Ishikawa Prefecture (石川県 Ishikawa-ken) is located in the Chūbu region in central Honshū and bounded by the Sea of Japan on the west and the north, Toyama Bay and Toyama and Gifu prefectures on the east, and Fukui Prefecture on the south. It is divided into the Kaga region to the south and the Noto Peninsula to the north. There are several islets north of Noto in the Sea of Japan, the largest of Hegurajima. The southern part of Kaga is mostly mountainous, while the area around the capital Kanazawa forms the prefecture's most extensive plain. The Noto Peninsula is hilly, with an uneven coastline creating many natural harbours. Precipitation is substantial, and the weather is frequently cloudy.


Kenroku-en (photo credit: bryan - CC BY-SA)

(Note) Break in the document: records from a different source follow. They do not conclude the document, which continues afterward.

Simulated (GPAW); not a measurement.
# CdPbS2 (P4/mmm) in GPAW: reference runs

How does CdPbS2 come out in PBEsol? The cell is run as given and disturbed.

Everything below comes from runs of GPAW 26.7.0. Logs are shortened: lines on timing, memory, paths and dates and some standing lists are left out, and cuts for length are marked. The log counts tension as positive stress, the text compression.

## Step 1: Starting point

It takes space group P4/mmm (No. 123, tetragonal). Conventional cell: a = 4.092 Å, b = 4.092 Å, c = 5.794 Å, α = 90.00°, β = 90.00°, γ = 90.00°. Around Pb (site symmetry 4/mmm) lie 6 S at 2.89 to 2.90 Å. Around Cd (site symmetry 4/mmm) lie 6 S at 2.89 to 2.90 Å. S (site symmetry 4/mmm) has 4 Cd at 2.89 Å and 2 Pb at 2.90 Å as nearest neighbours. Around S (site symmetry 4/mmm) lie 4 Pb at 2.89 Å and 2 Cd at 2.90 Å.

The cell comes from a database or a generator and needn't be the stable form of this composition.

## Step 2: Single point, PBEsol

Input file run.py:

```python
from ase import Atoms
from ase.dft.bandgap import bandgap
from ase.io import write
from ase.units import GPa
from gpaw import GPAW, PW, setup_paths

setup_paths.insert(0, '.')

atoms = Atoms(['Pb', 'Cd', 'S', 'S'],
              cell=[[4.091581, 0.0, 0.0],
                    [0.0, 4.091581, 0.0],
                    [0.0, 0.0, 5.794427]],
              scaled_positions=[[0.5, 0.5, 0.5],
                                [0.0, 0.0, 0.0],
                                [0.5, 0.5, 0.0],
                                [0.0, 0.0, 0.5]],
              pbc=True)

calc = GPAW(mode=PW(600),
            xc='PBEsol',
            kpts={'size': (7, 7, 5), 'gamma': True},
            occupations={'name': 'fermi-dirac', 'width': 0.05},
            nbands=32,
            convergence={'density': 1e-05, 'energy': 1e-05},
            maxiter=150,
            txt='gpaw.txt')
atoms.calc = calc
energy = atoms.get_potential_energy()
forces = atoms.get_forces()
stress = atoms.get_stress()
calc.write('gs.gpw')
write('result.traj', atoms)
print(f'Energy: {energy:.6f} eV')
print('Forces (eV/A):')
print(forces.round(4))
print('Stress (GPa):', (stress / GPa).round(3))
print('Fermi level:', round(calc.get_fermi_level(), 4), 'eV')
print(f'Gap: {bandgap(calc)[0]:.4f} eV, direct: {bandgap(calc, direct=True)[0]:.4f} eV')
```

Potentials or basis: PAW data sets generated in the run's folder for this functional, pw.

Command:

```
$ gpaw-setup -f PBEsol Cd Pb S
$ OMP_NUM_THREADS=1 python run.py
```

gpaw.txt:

The area that nowadays constitutes Ishikawa Prefecture was once part of Echizen Province (越前国 Echizen-no-kuni) as established under the Kokugun system in 646. In 718, four northern Echizen districts were made into Noto Province, and in 823 two eastern districts into Kaga Province. In the 15th century, the Ikkō-Ikki movement overthrew Togashi Masachika, the shugo (military governor) of Kaga and controlled the region for almost 100 years. Later, both Noto and Kaga came under the powerful Maeda clan's rule who fostered scholarship and arts. In 1872, Kaga and Noto were combined and formed the present Ishikawa Prefecture. The southern part of the former Echizen Province is now part of Fukui.


In the Kanazawa Plain, rice is grown, while fishing is a major industry on the Noto Peninsula. There are local textile and heavy machinery plants. Ishikawa is famous for several traditional handicrafts, such as Wajima-Nuri (輪島塗) lacquerware and Kutani ware (九谷焼 Kutani-yaki).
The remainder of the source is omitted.